Buening: Educational Barriers Negate Equal Opportunity


West High School Thursday afternoon in Salt Lake City (Photo by Maya Fraser | The Daily Utah Chronicle)

By Sarah Buening, Assistant Opinion Editor


America loves to use the term “equal opportunity” in reference to our access to success. Equal opportunity, by definition, would mean that every American has a level playing field without the existence of unjust obstacles or discrimination. But we don’t.

Hard work plus intelligence doesn’t always equal success, despite what good old-fashioned American ideals would have you believe. And while education is meant to be an all-accessible equalizer in the pursuit of success, it isn’t. The path to wealth and security is a much steeper climb for some than others, depending largely on class status and race.

While it’s certainly possible to achieve wealth from less privileged circumstances, most wealthy people had a head start. Reaching perfect equal opportunity may not be attainable but knocking down discriminatory barriers in education would get us closer to its realization.
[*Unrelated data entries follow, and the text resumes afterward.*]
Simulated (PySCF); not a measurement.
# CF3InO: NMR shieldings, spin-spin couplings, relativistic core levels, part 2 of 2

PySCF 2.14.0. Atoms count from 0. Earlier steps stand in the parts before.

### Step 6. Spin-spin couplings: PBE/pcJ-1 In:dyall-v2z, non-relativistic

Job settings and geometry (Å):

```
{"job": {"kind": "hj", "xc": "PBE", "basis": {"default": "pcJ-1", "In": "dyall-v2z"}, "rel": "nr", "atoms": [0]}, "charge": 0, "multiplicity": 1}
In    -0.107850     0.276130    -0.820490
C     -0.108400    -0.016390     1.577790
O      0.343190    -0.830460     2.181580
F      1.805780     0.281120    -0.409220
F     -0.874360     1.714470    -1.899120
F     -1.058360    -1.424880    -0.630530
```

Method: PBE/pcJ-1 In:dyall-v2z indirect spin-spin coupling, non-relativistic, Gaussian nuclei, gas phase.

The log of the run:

According to the Georgetown Center of Education and the Workforce, your birth status is a better indication of future success than intelligence. A child in the lower quartile of socioeconomic status with high test scores in kindergarten has a 3 in 10 chance of having a college education and a good entry-level job as a young adult. Comparatively, top socioeconomic quartile students with low test scores have a 7 in 10 chance.

This reality shows us that equal opportunity is a myth. Opportunity exists for everyone, but by a much narrower margin for underprivileged people. Winning the birth lottery ensures you a future of advantages, often including the inheritance of intergenerational wealth. Wealth concentration is greatly impacted by this transfer of wealth. Those in the top 10% of the income distribution have twice the probability of wealth inheritance of those in the bottom 50%. And for those at the top, the amount of inheritance is almost four times as large. As of 2017, the top 1% inherited an average sum of $4.8 million. In America, fifty wealthy dynasty families alone have $1.2 trillion in assets.

However, even besides these tangible inheritances of money and assets, those born into wealth were likely graced with many privileges throughout their upbringings. Society fails to recognize these advantages — illustrated by the Forbes 400 list claiming that most billionaires were entirely “self-made.”

For instance, consider access to better education. Wealthier families have the means to enroll their kids in private schools. These students are treated differently than their poorer counterparts. They normally have more expensive, quality materials for sports and school equipment. But that’s not all.

Enrollment in private, more expensive K-12 schools gives kids an edge in college admissions. Private school students are more likely to complete an advanced degree by their mid-20s than public school students. They also have higher averages on standardized tests.

These higher-income schools experience accelerating grade inflation which increases the student’s advantages — students who already have the luxury of hiring advanced tutors if they need extra assistance, and whose parents have the financial resources to help pay for expensive college tuitions in the first place. Perhaps this explains why rich students are far more likely to attend highly selective universities with the best mobility rates.

The system isn’t fair. Money practically guarantees greater access for those that inherit it. Speaking from personal experience, the uphill battle on the other end isn’t fun. At a young age, my family was forced to declare bankruptcy after a series of unfortunate and uncontrollable events. I was raised with the knowledge that I would need to make up the gap.

My success was contingent on outworking and outperforming everyone around me. This led to juggling work on top of school and sports, loading my schedule with as many AP classes as possible and inevitable mental health crises. For me, it meant years of desperation with the end goal of scraping together enough scholarships to support college education. And I’m not alone in that struggle.

By 2019 estimates, about 34 million Americans live in poverty. That’s only constituting those under the designated poverty line, which doesn’t include much of the lower class. So many people experience intergenerational poverty, resulting in a nearly unbreakable pattern of perpetual inequality. Worse, poverty cycles are plagued by their own additional inequalities. Minority communities, in particular, experience disproportionate impacts. This is unsurprising, as about 73% of inheritance recipients are white. Middle-class Black Americans also experience lower mobility and income levels than white middle-class Americans.

We need to remove the obstacles that make lower-class progression more challenging, and that starts with education. College needs to become more accessible and affordable. Kids like Jared Kushner, Donald Trump’s son-in-law who got into Harvard despite average high school academic records, shouldn’t get special treatment. Especially not because of the large donations their families make to their universities.

With the way our economy currently operates, smarts and grit can only get you so far. We don’t actually reward hard work and intelligence or promote “equal opportunity.” Unfortunately, if you want riches, you’d better hope your socioeconomic status is better than your intelligence.